Senate’s tax bill disappoints on corporate tax cut — The Senate Finance Committee’s tax reform bill, released on Thursday, was a disappointment for the stock market since it would delay a corporate tax cut until 2019. The delay wasn’t a big surprise for the markets since there were reports earlier this week that the Senate was considering such a delay. Another negative tax development on Thursday was that the House in its bill raised the one-time mandatory tax on overseas corporate cash to 14% from 12%.

The good news, however, is that the Senate at least wants to cut the corporate tax rate to 20%, which is the same level as the House. A 20% corporate tax rate would be below the global average of 23% and would slow the flight of U.S companies to lower-tax jurisdictions.

Another piece of good news was that the Senate plans to make the corporate tax rate cut permanent. That is much better than earlier talk of making the corporate tax cut effective for only 10 years, which would be a little use for large corporations that take a long view of taxation and investment.

Meanwhile, the House Ways and Means Committee on Thursday approved its tax reform bill and forwarded the bill to the House floor for a vote next week. Regarding the Senate bill, Senator Cornyn on Thursday said that the Senate is likely to take up the bill on the floor in the week after Thanksgiving. The two houses of Congress will then have to work on meshing the bills into a single bill that can pass both the House and Senate.

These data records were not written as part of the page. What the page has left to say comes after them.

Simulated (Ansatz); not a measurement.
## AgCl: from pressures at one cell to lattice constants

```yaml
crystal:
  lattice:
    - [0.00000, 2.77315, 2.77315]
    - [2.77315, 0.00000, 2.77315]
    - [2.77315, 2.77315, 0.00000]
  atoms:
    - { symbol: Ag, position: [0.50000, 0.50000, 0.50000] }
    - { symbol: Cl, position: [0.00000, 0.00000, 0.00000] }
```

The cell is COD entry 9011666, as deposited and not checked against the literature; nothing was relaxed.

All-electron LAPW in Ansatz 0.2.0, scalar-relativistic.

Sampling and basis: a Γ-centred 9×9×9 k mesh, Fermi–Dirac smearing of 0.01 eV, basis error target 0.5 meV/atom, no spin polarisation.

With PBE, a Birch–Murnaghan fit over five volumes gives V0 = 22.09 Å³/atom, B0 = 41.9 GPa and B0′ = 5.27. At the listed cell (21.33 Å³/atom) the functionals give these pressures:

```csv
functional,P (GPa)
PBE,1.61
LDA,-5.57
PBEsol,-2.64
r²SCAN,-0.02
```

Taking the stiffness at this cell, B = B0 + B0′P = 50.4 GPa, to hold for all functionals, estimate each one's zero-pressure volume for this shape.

The betting odds for the passage of a corporate tax cut by year-end fell by another -1 point to 20% on Thursday, adding to the combined -13 point drop on Tue-Wed. Congress is making progress on tax bills, but the fact remains that time is getting very short for approval before the end of the year. However, the end-year deadline is only a goal and Congress can easily take the tax bill up again after the Christmas holiday. Indeed, 75% of economists recently surveyed by Bloomberg believe that Republicans will end up passing some version of tax reform.

Tax reform will be disruptive to efforts to pass a new spending bill when the current continuing resolution expires on Dec 8. There will be a U.S. government shutdown on Dec 9 if a spending bill gets hung up by (1) White House demands for border wall funding, (2) Democratic demands for a DACA fix and a reinstatement of Obamacare cost sharing payments, or (3) Republican spending-cut demands or social riders. Congress may decide to just pass another continuing resolution to punt all those issues into early 2018 after Republicans hope to finish tax reform in December.

U.S. consumer sentiment expected to edge to new 13-3/4 year high — The market consensus is for today’s University of Michigan preliminary-Nov U.S. consumer sentiment index to show a small increase of +0.2 to 100.9, edging higher after Oct’s +5.6 point surge to 100.7.

U.S. consumer confidence in September was very strong with the University of Michigan’s index reaching a 13-3/4 year high and the Conference Board’s index reaching a 16-3/4 year high. U.S. consumer confidence is seeing support from (1) record highs in the U.S. stock market, (2) hopes for a personal tax cut, (3) rising household wealth with rising stocks and home prices, and (4) the strong labor market with the Oct U.S. unemployment rate falling to a 16-3/4 year low of 4.1%.

Negative factors for U.S. consumer sentiment include (1) Washington political uncertainty with the Russian investigation, (2) geopolitical concerns with North Korea and the Middle East, and (3) the Fed’s rate-hike regime.

Japanese stock gyrations may indicate period of consolidation — The Japanese stock market on Thursday showed some extreme volatility, suggesting that investors are getting cold feet about a market that has soared by an overall +21.5% in just the past two months. The index on Thursday initially rallied sharply by +2.0% to a new 25-3/4 year high, but then plunged by -3.6% in a matter of 74 minutes and was down by -1.7% on the daily low. The index closed the day mildly lower by -0.20%.

There was no obvious news to explain the downdraft, which suggested that the downdraft was due simply to a lack of buyers and a heavy bout of long liquidation pressure.

The sharp intraday sell-off is likely to discourage investors from continuing to buy Japanese stocks at such high levels. Indeed, a period of consolidation seems likely after the extraordinary 2-month rally. Moreover, the rally urge has been due mainly to optimism about Prime Minister Abe’s decisive election victory on Oct 22, which meant an extension of Japan’s easy monetary policy outlook but perhaps wasn’t bullish enough by itself to justify a +21.5% rally.